American Catholic servicemen and women and their chaplains are likewise called conscientiously to fulfill their duty to defend the common good. To risk their own lives in this defense is a great
service to our nation and an act of Christian virtue.

A time for solidarity.
We are not the first to experience such horrors. We now understand better the daily lot of millions around the world who have long lived under the threat of violence and uncertainty and have refused to give in to fear or despair. As we stand in solidarity with the victims of the terrorist attacks and their families, we must also stand with those who are suffering in the Middle East. We stand with all those whose lives are at risk and whose dignity is denied in this dangerous world.

A time for hope.
Above all, we need to turn to God and to one another in hope. Hope assures us that, with God's grace, we will see our way through what now seems such a daunting challenge. For believers, hope is not a matter of optimism, but a source for strength and action in demanding times. For peacemakers, hope is the indispensable virtue. This hope, together with our response to the call to conversion, must be rooted in God's promise and nourished by prayer, penance, and acts of charity and solidarity.
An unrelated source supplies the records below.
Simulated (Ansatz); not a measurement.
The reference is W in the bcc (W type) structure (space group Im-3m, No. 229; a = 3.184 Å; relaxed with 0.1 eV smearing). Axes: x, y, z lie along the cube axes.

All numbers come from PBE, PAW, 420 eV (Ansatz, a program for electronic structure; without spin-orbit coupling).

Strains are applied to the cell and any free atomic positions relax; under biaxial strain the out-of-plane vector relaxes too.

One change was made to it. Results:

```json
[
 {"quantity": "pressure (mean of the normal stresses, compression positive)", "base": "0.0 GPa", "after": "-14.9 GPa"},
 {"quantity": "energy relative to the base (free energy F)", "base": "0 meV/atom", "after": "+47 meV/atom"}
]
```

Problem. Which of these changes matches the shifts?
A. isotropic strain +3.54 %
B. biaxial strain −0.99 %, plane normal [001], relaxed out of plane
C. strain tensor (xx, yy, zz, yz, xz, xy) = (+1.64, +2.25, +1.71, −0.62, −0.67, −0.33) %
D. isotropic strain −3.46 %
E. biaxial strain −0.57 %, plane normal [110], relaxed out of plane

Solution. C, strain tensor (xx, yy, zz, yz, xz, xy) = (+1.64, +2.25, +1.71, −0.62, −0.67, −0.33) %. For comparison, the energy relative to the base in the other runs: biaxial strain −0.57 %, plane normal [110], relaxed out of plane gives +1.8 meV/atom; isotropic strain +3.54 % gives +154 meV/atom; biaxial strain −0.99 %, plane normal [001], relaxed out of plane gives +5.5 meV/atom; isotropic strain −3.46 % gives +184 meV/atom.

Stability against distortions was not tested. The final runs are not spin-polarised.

Our nation and the Church are being tested in fundamental ways. Our nation has a right and duty to respond and must do so in right ways, seeking to defend the common good and build a more just and peaceful world. Our community of faith has the responsibility to live out in our time the challenges of Jesus in the Beatitudes – to comfort those who mourn, to seek justice, to become peacemakers. We face these tasks with faith and hope, asking God to protect and guide us as we seek to live out the Gospel of Jesus Christ in these days of trial.

4 Comments:

Blogger 4HisChurch said...

Thanks for that post. It helps to be reminded of what we can "do" when something like this happens. Prayer and fasting are concrete things that really have an affect.

5:46 PM  
Blogger Saint Peter's helpers said...

You're very welcome. Yes, prayer and fasting are indeed what Our Lord Jesus did when the devil was tempting Him. So we must also do the same in His Holy Name, in order to fight evil in this world.

God bless.

9:13 PM  
Blogger Denice Hanley, DPM, M.Div. said...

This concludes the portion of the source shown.